The Symbolism of Poetry, by W.B. Yeats

Portrait of William Butler Yeats by John Singer Sargent 1908

Composed in 1900, Yeats’s influential essay “The Symbolism of Poetry” offers an extended definition of symbolism and a meditation on the nature of poetry in general.

The Symbolism of Poetry

by William Butler Yeats

“All writers, all artists of any kind, in so far as they have had any philosophical or critical power, perhaps just in so far as they have been deliberate artists at all, have had some philosophy, some criticism of their art; and it has often been this philosophy, or this criticism, that has evoked their most startling inspiration calling into outer life some portion of the divine life, or of the buried reality, which could alone extinguish in the emotions what their philosophy or their criticism would extinguish in the intellect.

They have sought for no new thing, it may be, but only to understand and to copy the pure inspiration of early times, but because the divine life wars upon our outer life, and must needs change its weapons and its movements as we change ours, inspiration has come to them in beautiful startling shapes.

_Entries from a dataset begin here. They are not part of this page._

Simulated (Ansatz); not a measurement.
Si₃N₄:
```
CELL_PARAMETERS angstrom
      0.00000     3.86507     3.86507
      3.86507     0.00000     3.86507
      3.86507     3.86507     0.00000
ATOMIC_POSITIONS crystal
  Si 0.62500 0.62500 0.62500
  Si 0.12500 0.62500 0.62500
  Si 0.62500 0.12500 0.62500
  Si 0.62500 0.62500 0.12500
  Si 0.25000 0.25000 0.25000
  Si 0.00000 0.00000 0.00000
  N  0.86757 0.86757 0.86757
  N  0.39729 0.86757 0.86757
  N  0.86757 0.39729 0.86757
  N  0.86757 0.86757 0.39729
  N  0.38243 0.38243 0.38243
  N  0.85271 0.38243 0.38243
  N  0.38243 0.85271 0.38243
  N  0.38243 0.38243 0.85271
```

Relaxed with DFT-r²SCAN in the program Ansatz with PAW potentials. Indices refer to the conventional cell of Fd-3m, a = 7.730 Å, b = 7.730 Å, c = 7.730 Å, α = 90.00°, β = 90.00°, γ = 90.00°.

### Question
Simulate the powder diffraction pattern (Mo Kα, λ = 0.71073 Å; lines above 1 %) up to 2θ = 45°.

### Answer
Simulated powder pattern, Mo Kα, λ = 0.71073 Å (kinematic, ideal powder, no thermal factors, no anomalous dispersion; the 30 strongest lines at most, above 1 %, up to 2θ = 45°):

The scientific movement brought with it a literature, which was always tending to lose itself in externalities of all kinds, in opinion, in declamation, in picturesque writing, in word-painting, or in what Mr. Symons has called an attempt “to build in brick and mortar inside the covers of a book”; and new writers have begun to dwell upon the element of evocation, of suggestion, upon what we call the symbolism in great writers.”

In “Symbolism in Painting,” I tried to describe the element of symbolism that is in pictures and sculpture, and described a little the symbolism in poetry, but did not describe at all the continuous indefinable symbolism which is the substance of all style.

There are no lines with more melancholy beauty than these by Burns:

The white moon is setting behind the white wave,
And Time is setting with me, O!

and these lines are perfectly symbolical. Take from them the whiteness of the moon and of the wave, whose relation to the setting of Time is too subtle for the intellect, and you take from them their beauty. But, when all are together, moon and wave and whiteness and setting Time and the last melancholy cry, they evoke an emotion which cannot be evoked by any other arrangement of colours and sounds and forms. We may call this metaphorical writing, but it is better to call it symbolical writing, because metaphors are not profound enough to be moving, when they are not symbols, and when they are symbols they are the most perfect of all, because the most subtle, outside of pure sound, and through them one can the best find out what symbols are.

If one begins the reverie with any beautiful lines that one can remember, one finds they are like those by Burns. Begin with this line by Blake:

“The gay fishes on the wave when the moon sucks up the dew”

or these lines by Nash:

“Brightness falls from the air,
Queens have died young and fair,
Dust hath closed Helen’s eye”

or these lines by Shakespeare:

“Timon hath made his everlasting mansion
Upon the beached verge of the salt flood;
Who once a day with his embossed froth
The turbulent surge shall cover”

or take some line that is quite simple, that gets its beauty from its place in a story, and see how it flickers with the light of the many symbols that have given the story its beauty, as a sword-blade may flicker with the light of burning towers.